After Great Pain, a Formal Feeling Comes
Who is the speaker in the poem, After Great Pain, a Formal Feeling Comes?
.

.
The speaker of the poem is unnamed, and does not speak from the first-person perspective as many of Dickinson's other speakers do. Instead, the speaker describes the aftermath of trauma from a more detached point of view, noting the body parts with the article "the" instead of attaching them to any particular person: "The Nerves" (2), "The stiff Heart" (3), "The feet" (5). This detachment helps emphasize the sense of numbness that the poem articulates, and presents the reader with a speaker who communicates in much the same way as someone undergoing the experience described in the poem. This correlation ultimately suggests that the speaker is speaking from experience, rendering the poem a personal and intimate look at grief at the same time it avoids a first-person lens.

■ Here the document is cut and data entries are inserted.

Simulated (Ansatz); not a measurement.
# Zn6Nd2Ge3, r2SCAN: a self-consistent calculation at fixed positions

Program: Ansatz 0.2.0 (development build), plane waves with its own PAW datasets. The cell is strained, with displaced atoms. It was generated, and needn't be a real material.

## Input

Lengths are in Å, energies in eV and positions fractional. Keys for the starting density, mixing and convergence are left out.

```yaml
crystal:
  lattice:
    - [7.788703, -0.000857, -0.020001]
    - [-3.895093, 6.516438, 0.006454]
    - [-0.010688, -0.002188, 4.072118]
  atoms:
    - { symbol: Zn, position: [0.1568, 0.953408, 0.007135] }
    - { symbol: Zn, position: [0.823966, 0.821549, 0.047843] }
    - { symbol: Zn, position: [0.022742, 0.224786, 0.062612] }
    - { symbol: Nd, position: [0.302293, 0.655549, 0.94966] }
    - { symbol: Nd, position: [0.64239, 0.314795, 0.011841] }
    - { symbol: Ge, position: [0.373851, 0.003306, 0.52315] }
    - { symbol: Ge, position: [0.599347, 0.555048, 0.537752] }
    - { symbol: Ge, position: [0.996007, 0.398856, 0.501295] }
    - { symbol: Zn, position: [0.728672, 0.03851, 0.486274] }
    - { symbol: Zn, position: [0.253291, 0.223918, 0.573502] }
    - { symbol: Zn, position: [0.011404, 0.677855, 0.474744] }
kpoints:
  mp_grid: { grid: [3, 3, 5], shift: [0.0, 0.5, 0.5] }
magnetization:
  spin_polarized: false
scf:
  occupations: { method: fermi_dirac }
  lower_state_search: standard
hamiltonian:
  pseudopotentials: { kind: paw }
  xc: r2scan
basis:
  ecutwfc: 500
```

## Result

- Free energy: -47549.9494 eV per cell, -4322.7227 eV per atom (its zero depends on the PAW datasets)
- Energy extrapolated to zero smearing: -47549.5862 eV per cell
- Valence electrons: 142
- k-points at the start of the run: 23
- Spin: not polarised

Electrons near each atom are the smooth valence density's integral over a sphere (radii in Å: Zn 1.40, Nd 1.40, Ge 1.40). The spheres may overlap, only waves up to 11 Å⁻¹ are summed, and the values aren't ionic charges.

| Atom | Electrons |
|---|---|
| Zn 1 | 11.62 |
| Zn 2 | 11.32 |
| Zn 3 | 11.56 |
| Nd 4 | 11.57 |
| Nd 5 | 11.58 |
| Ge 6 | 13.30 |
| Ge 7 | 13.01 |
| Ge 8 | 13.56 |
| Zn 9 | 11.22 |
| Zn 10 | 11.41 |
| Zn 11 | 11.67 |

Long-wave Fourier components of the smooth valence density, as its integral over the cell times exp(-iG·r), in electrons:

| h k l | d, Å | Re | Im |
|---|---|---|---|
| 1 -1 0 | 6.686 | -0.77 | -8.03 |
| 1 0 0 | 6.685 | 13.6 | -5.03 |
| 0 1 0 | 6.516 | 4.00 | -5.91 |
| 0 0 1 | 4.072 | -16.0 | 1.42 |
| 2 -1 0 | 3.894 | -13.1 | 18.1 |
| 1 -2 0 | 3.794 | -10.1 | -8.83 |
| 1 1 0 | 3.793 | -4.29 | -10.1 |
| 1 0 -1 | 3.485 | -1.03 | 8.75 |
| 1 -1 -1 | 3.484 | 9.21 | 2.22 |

The speaker is notably ambivalent about the subject matter, at times appearing disheartened by the state of post-traumatic grief and at other times appearing contented by it. The speaker's confusion, disorientation, and competing imagery help underscore the ambiguity of the subject matter itself. The speaker, like many grieving people, cannot discern how they feel about the aftermath of trauma; instead, they simply go through life in repetitive and habitual ways. At the end of the poem, the speaker implies that the period of grief will end with either death or freedom, which they ultimately suggest could be one and the same.